I am using the below code to compute the JS divergence between the two pdfs but I am getting some unexpected answers: I took three datasets A,B and C in this A and B are similar datasets and C is completely different from the A and B then I fit the gmm and computing the JS divergence between them but this cose is giving answer like:
Note: The PDFs are multivariate
A-A: 0.000000245 (which is expected)
A-B: 0.00243 (which is also expected since A and B are similar)
A-C: 0.003114 ( This is where I am confused I mean A and C are different then why this is very small)
from scipy.stats import entropy
import numpy as np
def js_divergence(pdf1, pdf2, epsilon=1e-10):
# Ensure the PDFs are normalized
pdf1_normalized = pdf1 / np.sum(pdf1)
pdf2_normalized = pdf2 / np.sum(pdf2)
# Add a small epsilon to avoid log(0)
pdf1_safe = pdf1_normalized + epsilon
pdf2_safe = pdf2_normalized + epsilon
# Calculate the midpoint between the two epsilon-adjusted, normalized PDFs
m = 0.5 * (pdf1_safe + pdf2_safe)
# Calculate the Kullback-Leibler divergences and then the Jensen-Shannon divergence
kl_divergence1 = entropy(pdf1_safe.ravel(), m.ravel(), base=2)
kl_divergence2 = entropy(pdf2_safe.ravel(), m.ravel(), base=2)

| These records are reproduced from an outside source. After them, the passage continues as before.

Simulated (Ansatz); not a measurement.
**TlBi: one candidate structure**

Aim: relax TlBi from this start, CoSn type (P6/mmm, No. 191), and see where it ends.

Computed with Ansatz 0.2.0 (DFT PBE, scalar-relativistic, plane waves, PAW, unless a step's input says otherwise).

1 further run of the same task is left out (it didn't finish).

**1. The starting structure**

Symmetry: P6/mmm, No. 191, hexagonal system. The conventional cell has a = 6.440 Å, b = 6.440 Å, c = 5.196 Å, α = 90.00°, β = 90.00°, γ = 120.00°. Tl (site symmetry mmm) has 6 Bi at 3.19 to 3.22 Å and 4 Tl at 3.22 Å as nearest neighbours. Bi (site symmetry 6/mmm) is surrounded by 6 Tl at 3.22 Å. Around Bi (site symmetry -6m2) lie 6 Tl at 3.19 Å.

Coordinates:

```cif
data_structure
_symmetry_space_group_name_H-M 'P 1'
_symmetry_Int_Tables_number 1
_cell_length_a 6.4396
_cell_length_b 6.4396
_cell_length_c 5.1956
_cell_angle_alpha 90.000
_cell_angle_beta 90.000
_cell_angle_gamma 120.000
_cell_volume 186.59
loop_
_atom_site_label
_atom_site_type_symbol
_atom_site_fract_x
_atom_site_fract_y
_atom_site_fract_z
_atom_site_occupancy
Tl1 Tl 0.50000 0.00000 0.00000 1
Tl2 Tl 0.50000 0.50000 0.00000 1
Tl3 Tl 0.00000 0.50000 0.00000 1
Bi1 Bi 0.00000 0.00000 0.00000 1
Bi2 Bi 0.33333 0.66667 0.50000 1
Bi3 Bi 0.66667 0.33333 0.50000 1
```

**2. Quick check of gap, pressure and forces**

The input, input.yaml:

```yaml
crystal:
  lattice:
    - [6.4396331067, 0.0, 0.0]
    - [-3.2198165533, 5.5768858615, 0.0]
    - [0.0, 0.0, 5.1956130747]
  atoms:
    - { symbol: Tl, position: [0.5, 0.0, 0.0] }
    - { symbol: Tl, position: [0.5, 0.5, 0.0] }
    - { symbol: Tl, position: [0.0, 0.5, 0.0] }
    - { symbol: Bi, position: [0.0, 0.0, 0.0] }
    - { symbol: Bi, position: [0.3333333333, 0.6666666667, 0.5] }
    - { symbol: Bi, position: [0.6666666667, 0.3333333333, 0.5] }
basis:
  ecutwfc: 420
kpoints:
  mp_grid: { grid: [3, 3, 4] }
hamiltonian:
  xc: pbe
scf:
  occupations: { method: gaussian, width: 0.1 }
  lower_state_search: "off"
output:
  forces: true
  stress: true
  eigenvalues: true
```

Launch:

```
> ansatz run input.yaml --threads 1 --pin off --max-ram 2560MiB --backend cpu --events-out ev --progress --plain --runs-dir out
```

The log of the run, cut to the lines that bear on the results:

js_div = 0.5 * (kl_divergence1 + kl_divergence2)
return js_div
# Calculate the JS divergence
js_divergence_cloud_1_2 = js_divergence(pdf_cloud_1, pdf_cloud_2)
print(f"JS divergence between cloud_1 and cloud_2: {js_divergence_cloud_1_2}")
I do not know what mistake I made please if someone can explain it!